Thursday, September 27, 2007

Japan's Notes Rise, Set for Biggest Quarterly Rally in a Year

Sept. 28 (Bloomberg) -- Japan's five-year government notes advanced, heading for the biggest quarterly rally in a year, after reports showed a slump in the housing market in the U.S. and a decline in consumer prices in Japan.

Yields fell from a six-week high after the reports prompted traders to cut bets the Bank of Japan will raise interest rates this year. Japan's bonds have returned 1.4 percent this quarter, according to a Merrill Lynch & Co. index, as losses tied to U.S. subprime mortgages sparked demand for government debt.

``It will take time to fully wipe out concerns over the subprime problem and housing slump in the U.S.,'' said Shinji Kunibe, a fund manager in Tokyo at the local unit of JPMorgan Asset Management, which oversee $847 billion in assets. ``A rate increase this year is a tough call under these situations.''

The yield on five-year notes fell 5 basis points to 1.2 percent at 11 a.m. in Tokyo at Japan Bond Trading Co., the nation's largest interdealer debt broker. The price on the 1.1 percent debt due September 2012 rose 0.233 yen to 99.531 yen.

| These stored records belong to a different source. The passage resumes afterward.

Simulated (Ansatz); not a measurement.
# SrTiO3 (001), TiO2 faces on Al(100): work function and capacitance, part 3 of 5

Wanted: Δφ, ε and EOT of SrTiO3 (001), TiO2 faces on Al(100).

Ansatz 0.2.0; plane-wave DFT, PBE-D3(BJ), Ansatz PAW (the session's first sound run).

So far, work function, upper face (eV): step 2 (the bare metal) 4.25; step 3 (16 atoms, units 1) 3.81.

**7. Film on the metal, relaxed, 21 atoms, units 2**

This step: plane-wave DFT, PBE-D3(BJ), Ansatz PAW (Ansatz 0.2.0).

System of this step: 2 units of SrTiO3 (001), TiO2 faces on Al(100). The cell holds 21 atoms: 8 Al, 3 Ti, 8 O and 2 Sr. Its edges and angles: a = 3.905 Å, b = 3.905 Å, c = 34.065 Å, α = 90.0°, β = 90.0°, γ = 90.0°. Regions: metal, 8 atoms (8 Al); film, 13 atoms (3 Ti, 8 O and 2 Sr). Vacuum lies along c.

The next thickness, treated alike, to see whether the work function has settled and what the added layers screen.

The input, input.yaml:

Five-year yields slid from 1.255 percent yesterday, the highest since Aug. 14. For the quarter, yields have fallen about 25.5 basis points. A basis point is 0.01 percentage point.

Treasuries rose yesterday on a Commerce Department report showing the pace of new U.S. home sales fell 8.3 percent to an annual rate of 795,000 last month from a revised 867,000 in July.

Consumer Prices

``Japanese bonds may track the rally in U.S. Treasuries,'' said Makoto Yamashita, Tokyo-based chief bond strategist at Lehman Brothers Japan Inc., one of the 25 primary dealers that are required to bid at auctions. Yamashita said he recommends investors to pick up bonds with 10-year yields above 1.65 percent for the next two weeks.

Trader pared bets that the Bank of Japan will increase rates in October, after a government report today showed consumer prices fell for a seventh month. Core consumer prices excluding fresh food declined 0.1 percent in August from a year earlier, matching the median estimate of 45 economists surveyed by Bloomberg News.

Investors see an 8 percent chance of a rate increase at the central bank's next meeting on Oct. 10-11, down from 9 percent yesterday, according to Credit Suisse Group calculations using overnight index swap rates.

Gains in bonds may be limited by speculation an increase in stocks will erode demand for government debt. The Nikkei 225 Stocks Average has gained 3.1 percent so far this week, heading for the biggest rally in a month.

Stocks Pressure Bonds

Japan's bonds often move in the opposite direction of stocks. Benchmark 10-year yields had a correlation of 0.91 with the Nikkei 225 in the past month, according to Bloomberg data. A value of 1 means the two moved in lock step.

``There's no reason to be bearish on the Nikkei,'' said Hitomi Kimura, a bond strategist at JPMorgan Securities Japan Co. in Tokyo. ``If we break 17,000, there will be more pressure on bonds.'' The Nikkei 225 declined 0.3 percent to 16,783.98.

A separate government report showed Japan's industrial production surged at the fastest pace in almost four years in August. Production climbed a seasonally adjusted 3.4 percent from July, the Ministry of Economy, Trade and Industry said in Tokyo today. The median estimate of 47 economists surveyed by Bloomberg News was for a 3 percent increase.

A technical chart that traders use to predict price changes suggests bonds may rebound. The seven-day relative strength index on 10-year yields was 75 yesterday. A level above 70 implies selling of the security may have lost momentum.

The yield on the benchmark 10-year bond fell 5 basis points to 1.67 percent. Ten-year bond futures for December delivery climbed 0.53 to 134.97 in Tokyo.